I don't find Bitzer and Vatz mutually exclusive. I think Bitzer might be arguing from his frame within Vatz's idea of rhetoric, but Vatz himself doesn't allow for rhetoric to be a specific idea, even one as vague as his. Bitzer deals with possibility while Vatz deals with potentiality. It's easy to say that Vatz's must be the correct idea because it's broader, but is it nearly as helpful as Bitzer's?

As far as the rhetorical situation Bitzer describes goes, I also don't see as many problems with it, maybe because my tenure does not depend on whether or how violently I disagree with something. Whether we like it or not, each rhetorical situation involves exigence, constraints and an audience. Vatz's rhetoric involves constraints that we invent personally, but as we move through life, our Bitzerian identification or Vatzian interpretation is going to have the exact same result. That bear is a definitive threat! vs. That bear will certainly eat me if it gets close! mean the same thing: run away.

Likewise, whether we invent the situation of pollution or not by naming it "pollution," X company will continue to dump industrial waste into X river, and frogs are actually mutating. Sure, we could interpret that positively as a sign of the return of Xenu or whatever, but they are mutating. They are changing, and the situation is a situation, different than it was before and noticeable. You are not going to get into that fishing boat and try to bring them all round to veganism. You cannot invent that much situation or get rid of that much constraint. The reality of these men, and of your persuasive ability is not stronger than their interpretation of their situation as a fishing-only one, despite the historical example of certain fishers of men who shall remain nameless.
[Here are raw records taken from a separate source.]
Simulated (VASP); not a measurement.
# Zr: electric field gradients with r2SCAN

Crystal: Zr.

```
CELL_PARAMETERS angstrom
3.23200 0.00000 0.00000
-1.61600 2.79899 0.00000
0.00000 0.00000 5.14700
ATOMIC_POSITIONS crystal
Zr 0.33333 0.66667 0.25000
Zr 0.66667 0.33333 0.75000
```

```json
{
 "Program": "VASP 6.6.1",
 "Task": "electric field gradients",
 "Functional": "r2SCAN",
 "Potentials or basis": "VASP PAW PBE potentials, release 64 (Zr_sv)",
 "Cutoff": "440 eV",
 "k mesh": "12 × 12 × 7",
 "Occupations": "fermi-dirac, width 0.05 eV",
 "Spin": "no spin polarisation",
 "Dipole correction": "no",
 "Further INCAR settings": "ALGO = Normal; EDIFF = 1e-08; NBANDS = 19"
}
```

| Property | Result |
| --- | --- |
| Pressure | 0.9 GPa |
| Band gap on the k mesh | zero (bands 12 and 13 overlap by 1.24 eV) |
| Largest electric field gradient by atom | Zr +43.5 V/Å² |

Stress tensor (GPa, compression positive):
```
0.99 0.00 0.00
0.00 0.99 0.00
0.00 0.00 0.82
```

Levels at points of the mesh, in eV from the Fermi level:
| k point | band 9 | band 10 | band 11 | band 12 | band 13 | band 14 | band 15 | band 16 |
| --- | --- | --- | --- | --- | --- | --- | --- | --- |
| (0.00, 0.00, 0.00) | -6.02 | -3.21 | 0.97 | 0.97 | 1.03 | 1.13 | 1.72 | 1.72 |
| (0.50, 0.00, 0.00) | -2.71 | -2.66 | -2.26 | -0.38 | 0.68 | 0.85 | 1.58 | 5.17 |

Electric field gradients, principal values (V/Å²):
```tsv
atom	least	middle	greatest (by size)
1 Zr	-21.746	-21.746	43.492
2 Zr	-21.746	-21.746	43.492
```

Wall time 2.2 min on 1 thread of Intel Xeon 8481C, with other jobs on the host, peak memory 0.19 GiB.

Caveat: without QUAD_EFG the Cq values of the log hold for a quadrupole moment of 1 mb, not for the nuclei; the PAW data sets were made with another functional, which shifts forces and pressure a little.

But you also can't say that the appropriate response to a situation is one that "fits," because many, many situations could potentially "fit" -- we know when we find one that does, but we never know how many we didn't find. Sure, Winston Churchill found himself a lot of "finest hours." But it doesn't give him enough credit to say that he found them just as they were and had the mystical ability to find the appropriate response. He was an amazing rhetor, and another rhetor could have found a totally different response to the situation which may have fit just as well. The only thing this means about Bitzer is that his "rhetorical audience" is too constrictive -- sure, the people who it was possible to persuade were persuaded by Churchill. But other people had a different fitting response. I see this most clearly in the abortion debates: to pro-lifers, the appropriate response is a violent one, since it is being committed as an act of lethal violence. To pro-choicers, the appropriate response is a peaceful one, since abortion is an action which brings peace to fraught women's lives. Who's right? We'd have to figure out whether abortion is right first. Are there two situations or one? How many appropriate responses?

It's silly to pick a side. I think what would work best for most people is to build from both ends -- select situations you recognize/interpret as in need of a rhetorical solution, but select situations which you personally can affect rhetorically. Constraints are negotiable, but not infinitely negotiable for anyone. Maybe Jesus would be able to convince the fishermen to go vegan; I can't. But at the Library Fair yesterday, which my boss did not tell me would be happening until she e-mailed me to turn up for my shift at PCL plaza and to "expect to get messy," I did successfully convince a bunch of people to make silly putty by hand, most of them people who were dead set against it once they figured out what we were doing. Their constraint was that they had to work in an hour; I negotiated that constraint by suggesting they wash their hands or get a friend to spend ten minutes rolling goo between their hands for "snap factor." I couldn't unconstrain everyone, but I could obviously unconstrain some people, because the situation required me to unless I wanted to face extreme librarian wrath.

Basically what this comes down to is that, perhaps, it's both the size of the ship and the motion of the ocean.

2 comments:

  1. Thank You, Charlotte! I was thinking that Vatz got off scott-free while everyone dissed on Bitzer. Vatz used the exact same raw materials as Bitzer, he just arranged them differently.
    Additionally, I don't think we should have to choose one over the other. Like you said, Build from both ends... That way we get the best of all worlds.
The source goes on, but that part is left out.